June 21, 2012 – NAFCU President and CEO Fred Becker hailed NCUA’s decision Wednesday to delay a board vote on a final rule on credit union service organizations that would require CUSOs to submit financial reports and details about their businesses directly to the agency.
“From the beginning, NAFCU’s efforts have been focused on opposing the rule as a costly and unnecessary regulatory burden proposed under questionable legal authority,” said Becker. “We are pleased that NCUA heeded our concerns and is not taking action on the rule at this time. We will continue to press NCUA on this issue and all other attempts at over-regulation.”
Writing members, Becker said the association is pleased that NCUA has heard the association's "strong objection" to the proposed rule. "NAFCU believes that regulatory over-reach is not only unnecessary in almost all cases, but can be detrimental to credit unions and their members," the NAFCU president wrote.
The CUSO rule was the only item slated for today's open NCUA Board meeting, which is canceled. Action on a final CUSO rule could be taken up at a later date.

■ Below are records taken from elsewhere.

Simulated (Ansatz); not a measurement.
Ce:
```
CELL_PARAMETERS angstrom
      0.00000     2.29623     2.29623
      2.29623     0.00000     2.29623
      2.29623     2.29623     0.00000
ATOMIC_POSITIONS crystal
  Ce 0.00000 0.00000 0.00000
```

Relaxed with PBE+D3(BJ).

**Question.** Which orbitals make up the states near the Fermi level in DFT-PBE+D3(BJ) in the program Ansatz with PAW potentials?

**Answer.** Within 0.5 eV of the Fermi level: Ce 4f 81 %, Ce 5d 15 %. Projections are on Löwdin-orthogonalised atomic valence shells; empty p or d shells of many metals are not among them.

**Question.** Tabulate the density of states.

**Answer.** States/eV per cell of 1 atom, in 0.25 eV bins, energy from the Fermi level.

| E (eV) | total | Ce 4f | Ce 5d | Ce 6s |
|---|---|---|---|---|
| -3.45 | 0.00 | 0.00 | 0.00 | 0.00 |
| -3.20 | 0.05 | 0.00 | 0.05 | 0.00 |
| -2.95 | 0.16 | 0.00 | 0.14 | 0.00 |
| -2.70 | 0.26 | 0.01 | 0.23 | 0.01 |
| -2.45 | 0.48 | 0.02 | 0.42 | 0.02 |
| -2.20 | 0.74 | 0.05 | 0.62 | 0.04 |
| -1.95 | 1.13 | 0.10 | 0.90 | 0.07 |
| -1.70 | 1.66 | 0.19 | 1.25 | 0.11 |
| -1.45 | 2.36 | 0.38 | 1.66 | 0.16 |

As proposed last year, the CUSO proposal would require all CUSOs to provide financial reports to NCUA and appropriate state supervisory authorities at least once a year. It would require any subsidiaries of CUSOs to follow all applicable laws and regulations, including NCUA’s CUSO rule. Additionally, it would extend CUSO rule provisions currently imposed only on federal credit unions to federally insured, state-chartered credit unions.
NAFCU opposed the rule as an attempted overreach by the agency into authorities it lacks under federal statute. The proposal would also impose added regulatory burdens on credit unions and CUSOs when only a very small percentage of credit union industry assets – 22 basis points at the time of the proposed rule’s issuance – is invested in CUSOs. Current rules also limit credit union investments in and loans to CUSOs to 1 percent of total assets.